On Sun, 23 Nov 2008, Duncan Coutts wrote:
On Sun, 2008-11-23 at 01:40 +0100, Henning Thielemann wrote:
On Sat, 22 Nov 2008, Thomas Schilling wrote:
It's a pattern match error, implemented by throwing an asynchronous exception. The idea being, that we only have one mechanism (well, an synchronous exceptions, thrown via throwIO).
Yes, I know that there's a difference between "error" and "exception", but I would argue that which is which depends on the program. For example, for most programs a pattern match error is a fatal condition, there's no sane recovery from it. OTOH, in a program like GHCi, a pattern match error in an executed statement is an exceptional condition, which we want to catch, so it doesn't kill GHCi.
It's completely ok to run something in a sandbox and try to observe errors. But that's debugging and I think there is no need to do this in many places of an application. In general handling errors automatically is not possible, because an error might also be if a program loops infinitely. Thus one should not generally handle an error like an exception.
In general I agree. I would advise against explicitly catching such exceptions just in the region where one is expecting them. That seems like bad design.

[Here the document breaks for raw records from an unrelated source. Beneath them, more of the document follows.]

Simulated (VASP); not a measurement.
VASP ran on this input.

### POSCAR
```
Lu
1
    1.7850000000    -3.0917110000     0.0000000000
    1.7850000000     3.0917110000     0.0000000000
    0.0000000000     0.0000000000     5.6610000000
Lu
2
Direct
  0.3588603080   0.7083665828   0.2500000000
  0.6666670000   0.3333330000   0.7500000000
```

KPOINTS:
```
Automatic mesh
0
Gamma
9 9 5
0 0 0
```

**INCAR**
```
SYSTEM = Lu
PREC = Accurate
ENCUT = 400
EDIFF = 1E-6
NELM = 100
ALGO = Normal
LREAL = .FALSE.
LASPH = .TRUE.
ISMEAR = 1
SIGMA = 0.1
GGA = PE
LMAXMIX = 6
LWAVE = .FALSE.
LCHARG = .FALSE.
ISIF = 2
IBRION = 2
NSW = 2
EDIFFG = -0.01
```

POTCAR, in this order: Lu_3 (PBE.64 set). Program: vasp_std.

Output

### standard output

On the other hand "top level" catch-all handlers that also catch such logic errors sometimes make sense. For example in a Haskell web server where we generate a page dynamically it makes a lot of sense to catch errors in the page-generation function, including pattern match errors, and produce a 500 error code response and log the error message.
That's a case, rather like ghci, where some flaw in the program can and should be compartmentalised. There's no attempt to clean up the error but it is a modular system and there is a clear boundary where failures can occur without bringing down the entire system.